News and Tribune

July 25, 2013

Administrative hires to be made soon in New Albany

City seeking parks superintendent, engineer and controller


NEW ALBANY — New Albany Mayor Jeff Gahan plans to fill three administrative positions over the next two weeks. But the third hire is a source of sorrow.

Gahan said Thursday he expects to hire a New Albany Parks superintendent and a city engineer within the next 14 days.

Those positions have been open for some time, as the city is seeking its first parks superintendent since launching its own recreational department in January.

The third hire will be a replacement for Controller Mary Ann Prestigiacomo, who died earlier this month after suffering a heart attack at the age of 47.

“The staff is still recovering from the loss of Mary Ann,” Gahan said. “She was an outstanding employee, and she was also a very kind person. She worked very well with everyone at City Hall.”

As the New Albany City Council will begin working on a 2014 budget next month, the controller’s office will be called upon to provide financial numbers and forecasts.

The city is also likely to soon purchase new software equipment, and Council President Pat McLaughlin said that will require a controller who can manage the new system.

“We’re going to have to have somebody who can jump-start that,” he said Thursday.

Shane Gibson, an attorney with the city’s legal department, and the deputy controller, have been managing financial numbers and the payment of bills since Prestigiacomo’s death.

The city has received applications for controller, and Gahan anticipated Thursday making a hire in 10 to 14 days.

Gahan announced in May he would be seeking to hire a city engineer, as the city has been without one since 2010.

Several council members have called for the position to be filled, and Gahan said he wants to hire someone with project management and engineering experience.

The city engineer will assist the sewer and stormwater utilities as well as help oversee the implementation of large infrastructure and quality-of-life projects, Gahan said.

There’s definitely a need for a city engineer, the problem has been finding a qualified candidate willing to accept the offered salary, McLaughlin said.

The pay for the city engineer is expected to be about $70,000, but McLaughlin said highly qualified candidates can often receive more pay in the private sector.

He said an ideal candidate may be a retired engineer, or a young professional who’s just starting their career.

Kathy Wilkerson has served as the interim Parks Director for almost seven months, and though she has been asked to take the permanent job, she’s maintained her desire to return to recreation manager so she can focus on programming.

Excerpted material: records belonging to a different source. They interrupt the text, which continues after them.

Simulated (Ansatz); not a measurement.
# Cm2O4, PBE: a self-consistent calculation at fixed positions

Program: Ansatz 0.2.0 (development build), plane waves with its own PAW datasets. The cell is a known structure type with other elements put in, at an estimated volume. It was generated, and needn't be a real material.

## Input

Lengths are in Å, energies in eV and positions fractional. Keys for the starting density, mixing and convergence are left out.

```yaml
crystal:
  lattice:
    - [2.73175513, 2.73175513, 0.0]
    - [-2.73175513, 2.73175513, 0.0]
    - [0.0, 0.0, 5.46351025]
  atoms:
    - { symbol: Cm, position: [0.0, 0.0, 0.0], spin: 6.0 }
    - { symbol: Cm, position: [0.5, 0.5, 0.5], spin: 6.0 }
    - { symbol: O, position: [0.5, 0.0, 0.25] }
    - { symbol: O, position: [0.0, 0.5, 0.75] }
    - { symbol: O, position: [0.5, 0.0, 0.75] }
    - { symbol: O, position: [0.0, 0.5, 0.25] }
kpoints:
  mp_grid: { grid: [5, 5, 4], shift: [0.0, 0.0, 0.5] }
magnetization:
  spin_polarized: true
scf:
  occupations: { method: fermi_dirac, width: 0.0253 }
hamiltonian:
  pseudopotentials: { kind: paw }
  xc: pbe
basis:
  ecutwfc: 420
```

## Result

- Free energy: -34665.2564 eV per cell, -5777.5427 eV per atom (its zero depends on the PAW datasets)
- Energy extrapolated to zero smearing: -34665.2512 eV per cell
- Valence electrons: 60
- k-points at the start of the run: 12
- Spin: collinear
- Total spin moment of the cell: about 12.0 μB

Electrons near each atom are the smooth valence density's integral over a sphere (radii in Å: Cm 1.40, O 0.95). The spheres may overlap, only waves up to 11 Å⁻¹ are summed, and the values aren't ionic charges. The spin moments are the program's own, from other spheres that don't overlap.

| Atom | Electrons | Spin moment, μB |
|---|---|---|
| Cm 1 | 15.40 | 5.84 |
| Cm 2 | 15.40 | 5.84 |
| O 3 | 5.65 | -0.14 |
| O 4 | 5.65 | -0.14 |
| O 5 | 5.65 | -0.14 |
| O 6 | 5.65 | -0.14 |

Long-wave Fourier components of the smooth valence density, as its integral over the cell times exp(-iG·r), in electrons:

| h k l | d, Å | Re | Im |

Gahan said the city has received applications from several qualified people for parks superintendent, and that a hire should also be made for that position within two weeks.

McLaughlin said the superintendent should be able to lead the new parks department because the city operates autonomously from Floyd County for the first time in almost two decades.

“We’d really like to see some things start happening with the parks, and not just the huge projects,” he said.

The city will start construction on an outdoor aquatic center and multiuse recreational facility within a year, as well as renovating Binford Park.